Photograph by Fairley Lloyd, Humans of the Dub
Who are some of your favorite musicians?
Well, I have a broad taste in music. Some of my favorite artists are Romeo Santos—he’s been in a couple of different bands—the lead singer of Foo Fighters, Dave Grohl, and then Drake. Those three guys are at the top of my list.
What attracts you to those artists?
I really enjoy the type of music they produce, musically and lyrically. All three of them have covered a bunch of different subgenres, like Drake under hip-hop. He’s been in a couple of R&B songs, and he’s been in a couple of club songs. Romeo Santos is predominately a bachata singer, but he’s also been in some salsa songs. And I think each of those three guys have some way of manipulating their instruments and using their lyrics to accompany the song.
Any favorite genres?
I’d like to say rock in a broad variety, so some of the softer sounds, sometimes more of the indie songs, or sometimes the harder, more metal-like type as well. Something like hip-hop, rap, I guess trap, R&B as well. And in Spanish it’s a whole other world, like salsa, bachata, merengue, you know, all that stuff. I just like music that you can really feel.
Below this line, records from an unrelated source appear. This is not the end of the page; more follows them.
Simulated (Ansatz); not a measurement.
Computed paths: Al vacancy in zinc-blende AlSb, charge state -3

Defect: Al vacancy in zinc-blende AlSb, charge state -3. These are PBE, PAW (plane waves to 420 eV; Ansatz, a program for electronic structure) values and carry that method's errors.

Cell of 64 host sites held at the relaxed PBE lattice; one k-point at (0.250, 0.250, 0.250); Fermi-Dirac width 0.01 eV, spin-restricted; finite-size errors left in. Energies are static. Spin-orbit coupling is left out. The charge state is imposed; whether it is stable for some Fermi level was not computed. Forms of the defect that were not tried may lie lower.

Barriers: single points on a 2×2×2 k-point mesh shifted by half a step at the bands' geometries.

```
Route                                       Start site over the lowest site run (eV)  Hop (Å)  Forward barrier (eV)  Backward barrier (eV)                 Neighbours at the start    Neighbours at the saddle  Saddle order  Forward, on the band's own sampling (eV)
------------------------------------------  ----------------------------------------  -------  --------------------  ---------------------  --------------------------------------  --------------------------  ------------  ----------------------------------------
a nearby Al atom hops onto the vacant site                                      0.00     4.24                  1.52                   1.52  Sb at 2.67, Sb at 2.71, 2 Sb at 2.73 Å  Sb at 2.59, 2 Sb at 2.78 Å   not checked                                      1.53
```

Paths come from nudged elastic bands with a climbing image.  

Do you mean like physically or mentally?
I mean, yeah, either way, honestly. Physically getting off a song that makes you feel like dancing, I think that’s awesome. But if it also makes you feel a certain way, emotionally, as well, I think that’s also awesome.
What are some of your favorite songs?
It would honestly depend on the mood I’m in. If I’m feeling, I guess happy, something with energy is always good, so I feel like I tend to lean more to an electronic style for that, something to keep me motivated. If I’m feeling kind of nostalgic, then I could just take all different turns because there are songs you could dance to that are very nostalgic, like salsa and bachata, for instance. Even though they sound very happy, the lyrics portray some of the sadness you see sometimes, so it all just depends in the mood I’m in.
Are there any lyrics or songs in general that speak to you?
Oh, man, that would be a lot of them! Maybe it will help if I talk a little bit more about my roots. So, there’s this Mexican group, Los Tigres Del Norte, and there’s this song called, “La Jaula de Oro”, which is “The Golden Dream.” The song just talks a lot about how an immigrant comes to the United States and still feel trapped. Even though they have like a better life, they still feel trapped because once you immigrate to this country, a lot of times it’s hard to go back, whether it’s family or other loved ones. So, the song kind of gives an insider perspective on what it’s like to feel like you’re trapped in a golden cage.
How does music influence your life?
Music has always been a big part of growing up. I haven’t really been able to stay in touch with that part of myself since college because I had to sell my instruments once to buy textbooks. But growing up, my dad played music, me and my brother played music. We participated in music in high school. I mean, I think it’s just something that’s always going to stick with me. And maybe now I don’t have as much of an opportunity to play as much as I’d like to, but I know that it’s something I’m going to want to do for the rest of my life.